Livery-cab passengers hailing rides through smartphone apps in New York City will get estimated fares for so-called surge pricing and itemized receipts, under rules passed Monday by the Taxi and Limousine Commission as it tries to keep pace with rapid changes in technology.

The rules package also requires that drivers’ ride-hailing apps be locked while the vehicles are in motion, to prevent drivers from becoming distracted when summoned for new fares. But one-touch or voice-activated acceptance of fares will be allowed.

The rules were meant to address the growing presence of ride-hailing apps, especially Uber, which has clashed with regulators in cities and countries around the world and fiercely protested the commission’s new rules when they were proposed this year.

The company was particularly worried about a rule that could have been read to mean that it had to seek the commission’s approval for any software changes, which Uber said could stifle innovation. Though the commission said that was not its intent, it modified the proposal to say it required notification of software updates, not approval.

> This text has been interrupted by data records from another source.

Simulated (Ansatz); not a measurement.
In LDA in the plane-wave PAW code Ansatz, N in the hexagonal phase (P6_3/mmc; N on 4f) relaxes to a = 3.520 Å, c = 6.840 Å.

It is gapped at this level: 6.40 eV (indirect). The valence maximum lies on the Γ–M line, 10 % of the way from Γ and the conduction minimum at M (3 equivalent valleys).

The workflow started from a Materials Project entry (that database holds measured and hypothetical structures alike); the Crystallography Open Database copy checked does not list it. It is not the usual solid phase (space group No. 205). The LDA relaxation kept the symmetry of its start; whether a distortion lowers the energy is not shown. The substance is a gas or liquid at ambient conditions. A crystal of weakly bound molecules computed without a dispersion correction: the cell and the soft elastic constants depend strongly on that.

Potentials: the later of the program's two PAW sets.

The chairwoman, Meera Joshi, said the commission’s goal was to make the rules “tech agnostic,” so they could be relevant throughout technological advances.

“Our point is not to go after one particular technology,” Ms. Joshi said. “It’s to provide baseline consumer protection and driver safety requirements that are in place regardless of what the latest and greatest technology being used in the cars is.”

The new rules, which will go into effect in 30 days, require companies to report any data breaches to the commission. The companies must also inform customers of their right to complain to the commission, which can suspend or revoke a livery driver’s license.

The rule change most apparent to passengers, however, was the one regarding surge pricing, which is the companies’ practice of charging more for rides during times of high demand. Passengers will have to be given fair estimates of how much they are about to spend on rides.

Both Uber and Lyft, another ride-hailing app, applauded the commission for modifying its proposal. “A big part of the rules were just codifying what we were already doing,” said Josh Mohrer, Uber N.Y.C.’s general manager.

But Michael Woloz, a spokesman for the Metropolitan Taxicab Board of Trade, which represents taxi medallion owners, who have felt pressure from the growth of Uber, said requiring approval of software updates was “a perfectly reasonable thing for a regulatory agency to ask for.”

“Uber threw a giant temper tantrum like the spoiled child they are,” Mr. Woloz said. “At the end of the day, they’re still going to be regulated the way New York City wants to regulate them, not the way they want to regulate themselves.”